Wednesday, June 8, 2011


A few months ago, before the quake, I had an amazing meal at Robata over by Yurakucho station (1-3-8 Yuraku-cho). Jane Hirshfield, poet, essayist, translator, and foodie, was in town for a reading, and the infinitely connected Leza Lowitz suggested this place, which has been host to Allen Ginsberg and Octavio Paz, among others. I've actually passed it for years, wondering how a crooked, blackened little building like that managed to survive. Who knew?

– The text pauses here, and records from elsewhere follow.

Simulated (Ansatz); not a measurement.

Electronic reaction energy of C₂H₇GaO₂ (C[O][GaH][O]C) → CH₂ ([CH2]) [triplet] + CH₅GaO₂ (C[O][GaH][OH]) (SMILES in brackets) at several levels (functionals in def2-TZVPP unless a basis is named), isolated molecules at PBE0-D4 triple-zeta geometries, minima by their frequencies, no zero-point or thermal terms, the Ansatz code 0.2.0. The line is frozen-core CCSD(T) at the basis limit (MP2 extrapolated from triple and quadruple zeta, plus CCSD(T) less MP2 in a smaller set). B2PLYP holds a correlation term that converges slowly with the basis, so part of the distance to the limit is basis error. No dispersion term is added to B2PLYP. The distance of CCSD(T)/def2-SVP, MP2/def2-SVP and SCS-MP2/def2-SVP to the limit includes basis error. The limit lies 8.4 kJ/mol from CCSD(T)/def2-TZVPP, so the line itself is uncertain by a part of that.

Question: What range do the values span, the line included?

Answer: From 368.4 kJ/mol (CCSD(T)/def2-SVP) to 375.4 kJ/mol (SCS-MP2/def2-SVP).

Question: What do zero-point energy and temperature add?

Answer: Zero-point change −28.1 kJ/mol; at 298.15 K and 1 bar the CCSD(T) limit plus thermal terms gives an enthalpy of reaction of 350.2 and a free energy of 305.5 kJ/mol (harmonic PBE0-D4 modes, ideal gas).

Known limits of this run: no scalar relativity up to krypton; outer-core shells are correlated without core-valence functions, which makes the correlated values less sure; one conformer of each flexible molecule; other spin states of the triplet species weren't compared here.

Inside, the place is an absolute warren, with tables tucked into nooks, and a counter covered in gorgeous plates of food, from which your meal is chosen for you. The proprietor, Inoue-san, is beyond old-school in his kimono and round glasses, and he speaks so softly I had to ask him about the dishes over and over. And yet he is no strict traditionalist--the cuisine is a mix of Japanese and European flavors, but without the showiness of the usual fusion. The plates are a carefully curated collection, some of which are made by the master craftsman Morioka-san, who Leza tells us is something of a wild mountaineer. I still can't believe I didn't break anything.

The first platter was like a Japanese antipasto, with grilled asparagus, tofu and goya (bitter melon), smoked salmon, cured mackerel, kabocha salad, and something like an eggplant caponata with sweet caramelized onions. We grazed until there was nothing left but a streak of tofu cream.

 Asari clams, potato, and shimeji mushrooms cooked with garlic and wine.
The dishes kept coming. Jane said it was the Chez Panisse of Japan, which was not crazy talk. The clams and shimeji mushrooms had something French going on with the wine and brine, and the oyster risotto had a little Venetian vibe, but everything retained a Japanese character with the local ingredients, like sweet, melt-in-your-mouth daikon radish.
A creamy risotto of oysters and mushrooms--just a little sweetness

Bonita sashimi with daikon, shiso sprouts, and little yellow pods that evidently grow into trees if they aren't tossed in a light ponzu dressing and gobbled up.
A crispy fried fish covered in a sweet and sour sauce, sauteed vegetables, and raw apple slivers.
The fruit over the fish was amazing, and the sauce was made with black vinegar. We picked the bones down to Smithsonian cleanliness.
Wagashi sweets to end the meal
More wagashi studded with pistachio
The dense little sweets were a perfect ending. We were full and swooning already when we heard that a very statuesque woman at the next table was William S. Burroughs' daughter. Is that possible? I think I misheard, but I like imagining how that might have been possible. Upstairs, we took a little tour of the salon where there are sometimes readings, special meals, and such. You know, like with artsy types. Every corner was crammed with books, paintings, and drawings--even a little sketch by Juliette Binoche. What? She's artsy.
The third floor salon
Inoue-san and Jane upstairs
It was a marvelous evening of lingering over each dish. We thanked Inoue-san for taking such good care of us, and stumbled back into the street, happy and amazed.

1 comment:

  1. I read about Jane's visit (and this place!) on Alan Botsford's blog, I believe. It sounds (and looks) marvelous, indeed. How I miss Japan.